History AI - Part III: Scraping

Target

The target site is completely free and public. While the site’s performance is sufficient it unfortunately isn’t well maintained: SSL cert is expired. Luckily the sought after information is available directly via REST calls. No html parsing necessary.

Process

The scraping process was performed on a Cloud Compute, Regular Performance, $5/month VM on Vultr.com. The attached 120GB block storage was quickly expanded to 500GB, which increased the cost from $3.00/month to $12.50/month. The scraping operation completed in approximately 1 month using tmux.

The documents on the target site were stored in a tree structure, with a handful of top-level nodes. Only the leaf nodes contained images. The website itself fetched a few results at a time, but the same pagination mechanism could be used to fetch significantly larger batches.

The Scraper

I created a scraper using a standard Go service architecture. The scraper was resilient to errors and system or network failures. The base code for the scraper can be found at cyber-nic/go-svc-tpl.

Only two scrapers were ever started concurrently. These scrapers targeted different data trees and had network delays of 500 and 1000 milliseconds respectively to limit the strain on the target site.

The scraper service was originally designed using a recurring function called for each new node encountered. However, this made it difficult to debug. I eventually changed the design so that each data node was added to a queue using the container/list package. The queue size was one of the main metrics that I tracked, and it often reached 500,000.

type ctxQueue struct{}

func contextWithQueue(ctx context.Context, q *list.List) context.Context {
	return context.WithValue(ctx, ctxQueue{}, q)
}

func queueFromContext(ctx context.Context) *list.List {
	if q, ok := ctx.Value(ctxQueue{}).(*list.List); ok {
		return q
	}
	panic("fail to get queue from context")
}

It was decided to simply re-created the api folder structure locally as this would allow human use more effective.

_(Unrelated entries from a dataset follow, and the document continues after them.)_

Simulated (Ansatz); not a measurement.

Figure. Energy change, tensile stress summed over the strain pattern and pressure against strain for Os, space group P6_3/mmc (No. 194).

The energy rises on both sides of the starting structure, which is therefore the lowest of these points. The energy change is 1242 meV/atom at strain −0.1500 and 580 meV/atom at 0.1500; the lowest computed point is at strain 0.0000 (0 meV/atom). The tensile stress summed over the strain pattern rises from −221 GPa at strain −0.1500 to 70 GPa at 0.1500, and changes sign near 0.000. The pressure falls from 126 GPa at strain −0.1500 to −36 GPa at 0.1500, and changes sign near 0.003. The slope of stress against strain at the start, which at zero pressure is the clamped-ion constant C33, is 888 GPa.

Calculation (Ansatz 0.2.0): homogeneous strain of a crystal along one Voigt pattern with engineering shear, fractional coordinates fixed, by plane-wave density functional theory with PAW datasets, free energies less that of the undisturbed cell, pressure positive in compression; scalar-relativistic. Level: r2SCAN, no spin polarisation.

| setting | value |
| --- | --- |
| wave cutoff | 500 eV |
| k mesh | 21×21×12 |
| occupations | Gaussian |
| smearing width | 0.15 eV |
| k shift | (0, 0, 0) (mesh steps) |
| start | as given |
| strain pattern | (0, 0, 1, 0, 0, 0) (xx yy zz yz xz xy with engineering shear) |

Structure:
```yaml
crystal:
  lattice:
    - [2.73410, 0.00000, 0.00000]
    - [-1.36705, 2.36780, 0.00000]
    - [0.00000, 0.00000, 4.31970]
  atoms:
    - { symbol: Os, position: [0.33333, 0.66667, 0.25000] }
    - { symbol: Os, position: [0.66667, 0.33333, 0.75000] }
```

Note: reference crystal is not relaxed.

The downloadFile function has to take into consideration that the SSL certificate is expired.

func downloadFile(URL, fileName string) (string, error) {
	// Get the response bytes from the url
	t := &tls.Config{InsecureSkipVerify: true}
	http.DefaultTransport.(*http.Transport).TLSClientConfig = t
	response, err := http.Get(URL)
	if err != nil {
		return fileName, err
	}
	defer response.Body.Close()

	if response.StatusCode != 200 {
		return fileName, errors.New("received non 200 response code")
	}

	// Create a empty file
	file, err := os.Create(fileName)
	if err != nil {
		return fileName, err
	}
	defer file.Close()

	// Write the bytes to the file
	_, err = io.Copy(file, response.Body)
	if err != nil {
		return fileName, err
	}

	return fileName, nil
}

An interesting problem was not knowing if the api would return a leaf or non-leaf node. Different branches were of various depths so it was challenging to predict. Keeping in mind that leaf nodes have an images property while non-leaf nodes have children nodes my solution was to create a single struct with the combined properties of both.

// Node is the representation of a leaf or non-leaf node returned by the api.
type Node struct {
  // both leaf and non-leaf have ID
	ID string `json:"id"`
	// non-leaf
	Childs []Child `json:"childs"`
	// leaf only
	Data []Image `json:"data"`
}

Using reflection it possible to write a handy HasField function which help identify if a node is a leaf or non-leaf.

// HasField function returns true if the provided field name exists
// as a field on the Node
func (n Node) HasField(f string) bool {
	value := reflect.ValueOf(n)
	field := value.FieldByName(f)
	return field.IsValid()
}

n := Node{
	ID: "abc",
	Childs: []Images,
}

n.HasField("Childs") // true
n.HasField("Data") // false

Finally, all json returned by the api was saved to disk. This allows for checking for a local copy prior of performing a network call and possibly avoiding it, saving time and resources on both the scraper and the target site.

The final tally is over 2,000,000 images of typed and handwritten documents. These were copied from the vultr blockstorage to a GCP bucket.

gsutil -m rsync -r ./bar gs://hai-foo-source/bar